The central figure in the week-long trial that closes on Monday is 35-year-old Salim Benghalem, a suspected Islamic State group commander wanted by the U.S. and France. He is believed to be in Syria and is being judged in absentia.

Benghalem's wife, who left Syria with their children, has told investigators he would return to France only to carry out attacks not stand trial — aiming for "a series of killings." The trial was being held in the aftermath of the Nov. 13 Paris attacks that killed 130 people, stunned France and sent Europe into a state of high alert.

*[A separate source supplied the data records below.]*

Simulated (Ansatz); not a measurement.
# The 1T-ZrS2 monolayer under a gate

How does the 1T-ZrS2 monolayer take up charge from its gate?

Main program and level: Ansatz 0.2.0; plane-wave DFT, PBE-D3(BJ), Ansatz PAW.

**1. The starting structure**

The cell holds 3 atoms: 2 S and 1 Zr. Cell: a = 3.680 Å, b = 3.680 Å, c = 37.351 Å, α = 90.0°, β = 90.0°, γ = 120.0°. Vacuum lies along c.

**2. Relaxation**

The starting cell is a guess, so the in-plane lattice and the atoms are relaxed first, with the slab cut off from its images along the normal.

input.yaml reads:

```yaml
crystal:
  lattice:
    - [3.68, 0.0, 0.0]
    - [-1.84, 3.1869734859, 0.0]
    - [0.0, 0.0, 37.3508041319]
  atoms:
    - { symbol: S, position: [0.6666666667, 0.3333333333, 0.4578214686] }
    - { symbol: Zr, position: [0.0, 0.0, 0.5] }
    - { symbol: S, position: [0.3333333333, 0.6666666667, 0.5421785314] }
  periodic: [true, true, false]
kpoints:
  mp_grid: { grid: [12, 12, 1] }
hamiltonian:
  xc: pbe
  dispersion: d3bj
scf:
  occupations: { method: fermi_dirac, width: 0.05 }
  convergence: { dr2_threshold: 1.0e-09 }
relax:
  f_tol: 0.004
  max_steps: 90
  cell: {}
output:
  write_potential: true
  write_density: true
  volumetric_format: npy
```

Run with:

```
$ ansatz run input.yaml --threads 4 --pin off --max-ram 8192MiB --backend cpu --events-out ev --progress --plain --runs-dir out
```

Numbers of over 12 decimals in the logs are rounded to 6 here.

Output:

The six French nationals present in court, all of whom could face up to 10 years in prison for their activities in 2013, sought to present themselves as far less committed to jihad than Benghalem. Four described themselves in testimony last week as naive about the situation in Syria.

The group played soccer together as children in the town of Thiais, just south of Paris, hung out as adolescents in school, or simply met on the journey to radicalization. After mostly brief stays in Syria, they all testified that they wanted to go home. The men minimized their roles with extremist groups, with some claiming that they went to Syria to do humanitarian work and had no role in fighting. Five of the six went to the northern city of Aleppo, dominated by rebels.

Abdelmalek Tanem, 26, an alleged recruiter, spent a full 18 months in Syria, from the end of 2012 until the spring of 2014, saying he helped French jihadis get to the Turkish border with Syria. He pledged allegiance first to the Nusra Front, an offshoot of al-Qaida, then to the rival Islamic State group, and said he left Syria because of the infighting among the groups.

He was arrested in Spain in April 2014 as he tried to make his way to Algeria.

Investigators, using phone taps, established a clear working relationship between Tanem and Benghalem. In court, however, Tanem distanced himself from the prime suspect who had celebrated the January attacks against the French satirical newspaper Charlie Hebdo and a Jewish grocery store in Paris that killed 17 people, plus the three attackers.

Tanem said he didn't "understand how Benghalem could radicalize in such a way," adding that he "condemns all attacks in France."

The defendants portrayed themselves as being unaware of the full gravity of their actions, or the difficulties they would encounter. Tanem, for instance, claimed he was simply looking for meaning in life.

"I went to Syria at first for humanitarian reasons," Tanem told the court. "Then I said to myself, 'Why not take part in combat?'" He said he never followed the temptation to fight, and dismissed his military training as minimal.

Another defendant, Karim Hadjidi, a 37-year-old who is married with four children, said he was among the recruited, but he couldn't afford to fight. He stayed in Syria for three weeks instead of the two months initially planned, because he didn't have enough money to stay.

"They gave me a Kalashnikov, but I didn't fire it because I didn't have bullets," he said. "Each bullet cost two euros ($2.18)."

Paul M'Barga, a 23-year-old Cameroonian who converted to Islam, said he stayed only five days in Syria "before being confronted with the reality." But before leaving, M'Barga had a photo taken of himself, all smiles, Kalashnikov in hand.

"It's a disguise," he insisted in court, about carrying the Kalashnikov. "It's like when you're little and you put on a Spiderman costume."